AI Movie Pipeline Updates

I want to create a short series on YouTube, using AI generated video. I posted previously about my planned pipeline. As I have learnt more some aspects have become clearer. This post updates some of those details.

Buy a Bigger Disk

I have a new desktop with a 4TB D: drive. I just filled it. Yikes! Carefully planning and managing the models you want to download and use may be a worthwhile financial investment! One of the advantages of some of the online services is they have preloaded model files already. (Meantime, I am off to look for an 8TB drive for my remaining free disk bay.)

Picking the Right Model Files

Model files can be huge. I started by being amazed by 2GB files. I ended up being grateful a 30GB model file could still be loaded on my RTX 5090. But you need compatible sets of model files. New to the space, I have found this a non-trivial exercise. I ended up downloading more files than I needed, or downloading the wrong (incompatible) files. It is a challenge. My advice, spend a bit of time trying to understand what model files you will need.

Image vs Video Models

Stable Diffusion 1.5, SDXL, and Flux are image generation models. Wan 2.1 and Wan 2.2 are video generation models, which you can also use to generate images by creating a video of one frame. Video generation models do a better job of generating consistent images across video frames. But you can use Wan 2.1 and Wan 2.2 Text to Video to generate a 1 frame video (an image!) as well.

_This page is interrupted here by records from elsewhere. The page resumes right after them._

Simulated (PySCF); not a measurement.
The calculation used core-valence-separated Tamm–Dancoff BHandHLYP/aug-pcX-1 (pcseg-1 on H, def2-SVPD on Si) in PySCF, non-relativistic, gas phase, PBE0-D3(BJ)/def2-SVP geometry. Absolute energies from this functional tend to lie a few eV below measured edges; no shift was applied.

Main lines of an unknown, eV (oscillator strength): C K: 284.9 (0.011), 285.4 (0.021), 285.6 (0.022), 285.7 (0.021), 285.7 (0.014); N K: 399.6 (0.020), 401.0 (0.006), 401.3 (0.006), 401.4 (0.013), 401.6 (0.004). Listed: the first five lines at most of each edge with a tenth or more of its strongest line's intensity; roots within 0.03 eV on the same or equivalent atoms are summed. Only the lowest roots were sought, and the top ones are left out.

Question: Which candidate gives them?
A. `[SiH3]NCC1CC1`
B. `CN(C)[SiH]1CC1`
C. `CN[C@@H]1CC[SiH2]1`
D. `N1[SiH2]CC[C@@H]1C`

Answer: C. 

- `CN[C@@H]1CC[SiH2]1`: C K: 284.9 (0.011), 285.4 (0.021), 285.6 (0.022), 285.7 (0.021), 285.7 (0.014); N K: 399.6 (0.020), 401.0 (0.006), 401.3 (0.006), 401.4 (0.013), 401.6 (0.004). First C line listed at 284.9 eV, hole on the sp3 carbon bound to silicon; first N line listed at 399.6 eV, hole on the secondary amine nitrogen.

Wan 2.1 or 2.2? fp16, fp8, or bf8?

Unfortunately, the Wan model files are big. Wan 2.1 has a 1.3B parameter model and a 14B parameter model. I personally found the output of the 1.3B parameter files not to my satisfaction, so I went with the 14B parameter model files. Okay, ego might have been an influence. (I bought this new GPU card so I am going to USE it!) The problem is when you start adding more capabilities, the size gets bigger. Even though I started fitting in memory

One trick to keep the file size under control is to use the fp8 or bf8 files instead of the fp16 versions of model files. These use less precise floating point numbers (8 bits instead of 16 bits). The bf8 encoding uses an extra bit for the exponent allowing it to represent a wider range of numbers, which is frequently useful for AI models.

Wan 2.2 now has 1.3B, 5B, and 14B parameter models. The 5B improves the quality over the 1.3B model, but the 14B parameter model is better again. The 5B model is a nice size for common consumer GPU cards.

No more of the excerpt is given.